The Zen masters warn that when the cup is full the student cannot learn. In the same vein, Socrates described himself as wise only in the sense that he knew that he did not know. Ignorance, like the open space in a photograph, has far more constructive and creative power than we generally acknowledge. Predictably, though, universities, and the knowledge factories of popular culture, place far more emphasis on the acquisition and juxtaposition of facts and data than on expanding the gaps between what we confidently feel we know.
Still, most instructors have probably griped about students with overly full cups. We likely recognize a student’s reflexive confidence in her social, religious or political views as limiting and immature. We may even conclude that such rigid certainty correlates well with the student’s limited critical thinking skills. But, of course, it isn’t only, or even primarily, college students who can be parochially solipsistic. It’s a habit pretty much all of us fall into at least some of the time, though we may develop elaborate self-concepts and justificatory schemes that prevent us from noticing such unearned confidence.
In my own case, for example, the fact that I have been professionally and chronically focused on epistemological uncertainty — even my decades-old dissertation explored feminist critiques of objectivity — has not kept me from glomming onto paradigms and opinions with a tenacity they do not deserve. Like most people, I often leap from one apparent rock of certainty to another, reflexively avoiding the roiling water between for long stretches. In my case, though, and I think this is partly because I’m a philosopher in (voluntary) exile, I eventually judge my confident perches to be nearly as unsettling as the chasms below. I’m faced with questions, often from generously (or arrogantly) critical others, sometimes from life itself, that I become unwilling and unable to wave away.

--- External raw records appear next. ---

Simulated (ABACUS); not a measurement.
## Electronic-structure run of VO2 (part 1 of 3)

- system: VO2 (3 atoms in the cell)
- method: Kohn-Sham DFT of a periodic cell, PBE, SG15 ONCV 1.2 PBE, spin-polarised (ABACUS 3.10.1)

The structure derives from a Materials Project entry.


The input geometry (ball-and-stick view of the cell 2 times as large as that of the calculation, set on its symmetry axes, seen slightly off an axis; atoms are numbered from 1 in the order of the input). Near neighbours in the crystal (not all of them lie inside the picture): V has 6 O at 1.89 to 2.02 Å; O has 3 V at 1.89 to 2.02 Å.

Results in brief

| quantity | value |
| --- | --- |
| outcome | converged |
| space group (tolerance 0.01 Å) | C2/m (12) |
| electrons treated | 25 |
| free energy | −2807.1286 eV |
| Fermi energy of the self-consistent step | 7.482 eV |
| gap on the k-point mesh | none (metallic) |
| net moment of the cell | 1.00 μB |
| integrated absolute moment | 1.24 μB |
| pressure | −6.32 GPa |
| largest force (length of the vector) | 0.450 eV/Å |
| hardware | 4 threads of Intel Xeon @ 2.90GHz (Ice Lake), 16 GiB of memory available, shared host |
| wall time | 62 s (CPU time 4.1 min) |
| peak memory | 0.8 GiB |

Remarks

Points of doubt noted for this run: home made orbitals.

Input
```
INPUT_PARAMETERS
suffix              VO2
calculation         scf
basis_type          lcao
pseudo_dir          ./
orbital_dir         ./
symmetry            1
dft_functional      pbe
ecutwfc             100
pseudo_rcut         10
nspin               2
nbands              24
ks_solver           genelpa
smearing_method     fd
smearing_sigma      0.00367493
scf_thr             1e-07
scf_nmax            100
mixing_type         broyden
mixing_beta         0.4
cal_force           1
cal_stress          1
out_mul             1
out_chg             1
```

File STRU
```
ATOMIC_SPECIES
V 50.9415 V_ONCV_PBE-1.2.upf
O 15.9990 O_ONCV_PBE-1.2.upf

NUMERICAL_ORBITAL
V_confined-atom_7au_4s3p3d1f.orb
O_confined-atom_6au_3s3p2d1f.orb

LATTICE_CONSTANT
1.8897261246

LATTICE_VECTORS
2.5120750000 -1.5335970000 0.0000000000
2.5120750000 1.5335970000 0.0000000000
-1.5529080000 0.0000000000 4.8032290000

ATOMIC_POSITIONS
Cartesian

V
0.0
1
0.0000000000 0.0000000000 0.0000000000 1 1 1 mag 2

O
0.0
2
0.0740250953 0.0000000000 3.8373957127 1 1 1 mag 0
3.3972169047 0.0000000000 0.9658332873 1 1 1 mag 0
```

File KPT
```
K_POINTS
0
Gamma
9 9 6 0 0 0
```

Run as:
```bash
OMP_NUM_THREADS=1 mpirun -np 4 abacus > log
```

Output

It isn’t that I always abandon a cherished position in light of hard questions, but, rather, that such critiques can remind me of the fragility of ideologies as such, and of the intellectual and spiritual potential of epistemological humility. And in such moments of (wretched or blissful) uncertainty, I recall that, like a too-hot sauna or a deliciously assertive massage, uncertainty too is an experience I can sink into and savor. It’s a liminal zone in which my beliefs can come and go like weather, a place where concepts and opinions do not warrant or require my sycophantic allegiance. And it’s when I’m least certain about what I know that I feel myself to be a true intellectual, teacher, and spiritual traveler. Whenever I feel able to genuinely entertain that I may be wrong — and this does not happen as often as I would like — I know that I am on to something.
Of course, the implications for falling newly and repeatedly in love with ignorance are far reaching, in the classroom, the synagogue, and the cultural milieus of science and politics. It matters if there are gaps in peoples’ attachment to ideas about drugs, immigrants, fiscal policy, or how to interpret that iconic Frost poem. But it also matters in more personal contexts, for example, in relationships with other people. Just as it is a sort of sin against liberal education to stubbornly attach myself to ossified beliefs about reality, so too I am failing if I become addicted to my perceptions, opinions, and judgments about other people.
Once I have committed to an interpretive framework in which someone is stupid, fabulous, deluded, princely, or just plain evil, I will find all the evidence in the world to support my view. Everything that obtuse idiot (or paragon of virtue) says or does will be slotted into the preexisting interpretive boxes I have built. And while it may be a reliable boon to my own ego to have my beliefs about others magically and endlessly confirmed, it also guarantees that I will never truly encounter actual others. Rather, like the narcissist entranced by her own fantasy or nightmare, I will engage primarily with my own mental constructs, repeatedly finding objective proof of another’s sin or saintliness in projections of my own creation.